Today is April Fool’s Day (the Anglo-Saxon world’s equivalent of el Día de los Inocentes on December 28), a tradition dating back to times when fake news was not taken so seriously as today but was permitted solely on that day and transmitted in a spirit of tongue-in-cheek leg-pulling (if that anatomically mixed metaphor may be excused). It was the year before my entry into the Buenos Aires Herald newsroom but I was told that for the April Fool’s Day of 1982 some of my colleagues toyed with the idea of announcing an Argentine invasion of the Malvinas although refraining – only for truth to be stranger than fiction the next day.

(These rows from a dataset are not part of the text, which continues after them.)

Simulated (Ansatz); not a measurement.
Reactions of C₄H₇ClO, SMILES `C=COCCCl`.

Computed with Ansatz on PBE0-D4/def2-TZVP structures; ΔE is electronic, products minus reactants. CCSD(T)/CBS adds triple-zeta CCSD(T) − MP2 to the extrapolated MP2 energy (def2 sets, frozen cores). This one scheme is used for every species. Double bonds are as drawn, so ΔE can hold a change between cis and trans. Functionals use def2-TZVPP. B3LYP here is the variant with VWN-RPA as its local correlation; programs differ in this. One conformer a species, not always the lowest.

Anyway the topic of today’s column is convertibility, since for reasons best known to himself Domingo Cavallo (who might have known better with his Harvard education) chose April Fool’s Day to launch peso-dollar parity back in 1991 – a proposal which would seem even more like leg-pulling nowadays. The typical April Fool hoax is either immediately met with complete disbelief or (if swallowed) the deceived recipients are quickly reminded of their innocent ingenuity (“April Fool, you!”). But convertibility would prove to be perhaps the longest April Fool ever, lasting 3,934 days until early 2002.
Yet it would be unfair to dismiss convertibility as an April Fool hoax (quite apart from the fact that it can be dated back to its approval by Congress on March 27, 1991). Although demonised throughout this century on the back of its disastrous end (much like the Mauricio Macri Presidency in more recent years) with the 2001-2002 meltdown, convertibility also brought some good times – four straight years of rapid growth, as well as doing the trick in bringing inflation down from 3,079 percent in 1989 to three percent in 1992 (the same annual figure surrealistically forecast for next month early this year by Economy Minister Sergio Massa). Even the best years have been criticised for taking unemployment up from seven percent to 17.5 percent in 1995 but this was the price of productivity gains from structural reforms rather than convertibility as such. Dollar-peso parity was hamstrung by fiscal indiscipline with the deficit averaging four percent of gross domestic product during the 1989-1999 Carlos Menem presidency – convertibility also had the misfortune of co-existing with the balanced budgets of Bill Clinton (with fiscal surpluses in his last four years) when ‘Reaganomics’ or the United States fiscal deficits of this decade might have been better company. But convertibility was ultimately doomed by being inextricably linked to a world currency and hence vulnerable to international turbulence – Mexico’s tequila crisis of 1995, Russia in 1997-1998 and the Brazilian maxi-devaluation of 1999 proved fatal.
Annual inflation might now be three digits and not four as in 1989 and 1990 but the yearning for something akin to convertibility is just as strong today. The highly fashionable libertarian economist Javier Milei has proposed simple dollarisation (sustained by Ecuador for almost quarter of a century) without convincing most of his colleagues how you can dollarise without dollars – he has proposed swapping off government bonds against Leliqs but do two wrongs make a right? Even with President Alberto Fernández cosying up to his US host Joe Biden in the White House last Wednesday, the government does not contemplate going down that road, especially after demonising convertibility nineteen to the dozen for so long – instead, buoyed by Lula’s return to the presidency, they have floated monetary unification with Brazil. While rubbished as “a horrible plan” even by such a friendly economist as the 2008 Nobel Prize winner Paul Krugman (no accident that his surname begins with a K), the proposal has been bizarrely applauded by the hawkish opposition deputy Fernando Iglesias, who finds merit in binding Argentina to the macro-economic stability of a larger but symmetrical commodity-based economy like Brazil. But the euro experience has also shown that monetary unification entails long years of harmonising macroeconomic coordinators.
Instead of long years the government has a few frantic months as it attempts to coast through to the August primaries, the October elections and the inauguration of a new president in December – only if it fails to keep afloat and hyperinflation runs riot can any drastic currency reform be expected. Since any new government may have to hit the ground running after taking office on December 10, we should not rule out the 21st century version of a convertibility plan launched on an April Fool’s Day starting life on December 28 – Día de los Inocentes.